Not too long after that, I discovered I was pregnant and, not too long after that, I discovered it’s pretty impossible to write when you have a young baby. I know some people do it but I don’t have access to that stuff any longer. I’ve run out of the witch’s brew that let me, for so many years, “push through” at any cost. Or maybe I’m just better at seeing the cost. (Usually, uncomfortably, the cost seems to be evident in the faces of the people around me; my loved ones.) Even writing this short article, I have been interrupted by a waking toddler twice. (It could just as easily have been a dog: we got a puppy a year ago too.) But I have written it. In bits. I have stolen time. I’ll know tomorrow where I stole it from: it’ll be the moment I lose my [energy, patience, calm, enthusiasm, joy, laughter, creativity—pick one].

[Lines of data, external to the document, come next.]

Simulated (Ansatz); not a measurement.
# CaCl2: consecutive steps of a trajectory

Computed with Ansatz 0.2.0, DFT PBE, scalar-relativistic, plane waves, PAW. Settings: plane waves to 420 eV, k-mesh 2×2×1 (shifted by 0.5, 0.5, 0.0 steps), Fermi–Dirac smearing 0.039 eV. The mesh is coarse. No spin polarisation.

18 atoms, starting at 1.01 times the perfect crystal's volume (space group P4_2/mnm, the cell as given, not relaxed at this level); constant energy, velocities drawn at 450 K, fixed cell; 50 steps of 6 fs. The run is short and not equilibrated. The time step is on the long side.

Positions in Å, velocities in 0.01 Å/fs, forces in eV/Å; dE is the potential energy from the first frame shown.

There’s only one reason we don’t write

So there are my reasons, some of them. My disclaimer might serve to put “on the page” a little of the missing “off-page” action of the last long while, so that continuity of some kind can be sustained. But really there’s only one reason we don’t write, however much we mean to, or think to, or yearn to, and that is: we don’t write. The only way to keep writing is to keep writing, in whatever bits of time you have each day. Ten minutes will do, I have found. It’s the only way to ensure you have written—have some writing: i.e. written evidence of having written. It works just as achievement does: little, or sometimes tiny, parts of achieving the bigger thing that get done each day and add up to the thing that, eventually, you and everyone else can point to and say, “Look what you’ve achieved!” Sometimes it’s health; sometimes it’s a whole human; sometimes these things take priority and we don’t end up putting in the daily work on writing, not even ten minutes. Sometimes that’s okay.